Sunday, May 20, 2007

Bakke - Sunday, May 20th Session 2

Ray begins this session with the Filioque crisis that hit in 787 – The Latin phrase “and the Son” the Holy Spirit comes from the Father and the Son – the Western church added this to the Nicean Creed in 787. This eventually split the eastern and western church in 1054. The issue for the Eastern church were twofold: one you don't change creeds, make a new one but don't change the creed that took so long to wrestle through and second, Islam was coming through the East and had the same Shema as Israel - there is one God, for the Eastern church adding the phrase would seem they were advocating for three Gods.
The Western church also had reasons for adding the phrase one of which is they were working in tribal cultures that seemed to view Jesus as a super tribal chief rather than God. This is an important concept for us today as we approach mission. In the western church we don't trust the Spirit we trust Christology. We preach Christ to unleash the Holy Spirit. The Orthodox churches believe the Holy Spirit is unbounded - you don't bring Christ to a community, you discover Christ in the community.
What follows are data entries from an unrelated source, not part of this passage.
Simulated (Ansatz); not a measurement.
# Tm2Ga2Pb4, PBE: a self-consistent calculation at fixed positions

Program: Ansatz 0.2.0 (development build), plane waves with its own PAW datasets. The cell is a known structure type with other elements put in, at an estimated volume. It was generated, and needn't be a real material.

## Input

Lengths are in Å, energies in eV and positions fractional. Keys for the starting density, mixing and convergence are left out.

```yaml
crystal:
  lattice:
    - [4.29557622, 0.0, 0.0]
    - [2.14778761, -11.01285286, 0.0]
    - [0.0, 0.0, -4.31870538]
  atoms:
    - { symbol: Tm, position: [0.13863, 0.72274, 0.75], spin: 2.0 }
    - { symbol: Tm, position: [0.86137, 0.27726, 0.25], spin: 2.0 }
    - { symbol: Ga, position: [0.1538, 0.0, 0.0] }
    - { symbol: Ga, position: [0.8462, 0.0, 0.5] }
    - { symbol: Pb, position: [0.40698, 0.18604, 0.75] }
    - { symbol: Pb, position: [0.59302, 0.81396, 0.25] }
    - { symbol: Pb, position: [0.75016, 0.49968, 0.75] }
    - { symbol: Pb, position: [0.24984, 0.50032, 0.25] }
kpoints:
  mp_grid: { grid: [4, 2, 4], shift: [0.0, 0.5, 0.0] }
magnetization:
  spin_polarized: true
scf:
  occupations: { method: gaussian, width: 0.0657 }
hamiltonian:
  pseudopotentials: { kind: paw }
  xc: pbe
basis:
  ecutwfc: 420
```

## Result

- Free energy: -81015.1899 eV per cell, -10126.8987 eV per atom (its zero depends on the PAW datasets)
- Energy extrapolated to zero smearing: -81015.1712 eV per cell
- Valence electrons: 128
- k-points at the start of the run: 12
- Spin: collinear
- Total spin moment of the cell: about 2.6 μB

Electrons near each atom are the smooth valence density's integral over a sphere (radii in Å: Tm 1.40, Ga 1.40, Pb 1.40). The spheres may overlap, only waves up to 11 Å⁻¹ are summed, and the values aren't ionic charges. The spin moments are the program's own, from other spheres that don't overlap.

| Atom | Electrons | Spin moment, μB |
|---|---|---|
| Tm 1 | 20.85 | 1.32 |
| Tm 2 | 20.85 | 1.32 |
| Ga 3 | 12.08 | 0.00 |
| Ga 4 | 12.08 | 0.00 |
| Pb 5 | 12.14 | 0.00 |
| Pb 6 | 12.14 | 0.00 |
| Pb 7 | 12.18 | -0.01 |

Next we looked at Monasticism beginning with the Desert Father's and then up through Francis and Dominic. One interesting point that came up that through half of its history the Roman Catholic Church allowed priests to marry. It wasn't until Benedict that priests became celibate. The cause for this is too long to go into. Today with the decline in the priesthood and with the chruch moving toward a Latin and African world maybe Pope Benedict (who ended limbo last week) will bring reform by allowing priests to marry.
We concluded this session with a lecture and discussion on the crusades.

1 comment:

Pat L said...

Rose, I'd love to hear more of your (and Ray's) thoughts on the Ohrodox model of hte Spirit - I've been intrigued by this before. Your comment that "we preach christ to unleash the holy spirit" certainly appears to be true; it's an interesting thing to think through implications of.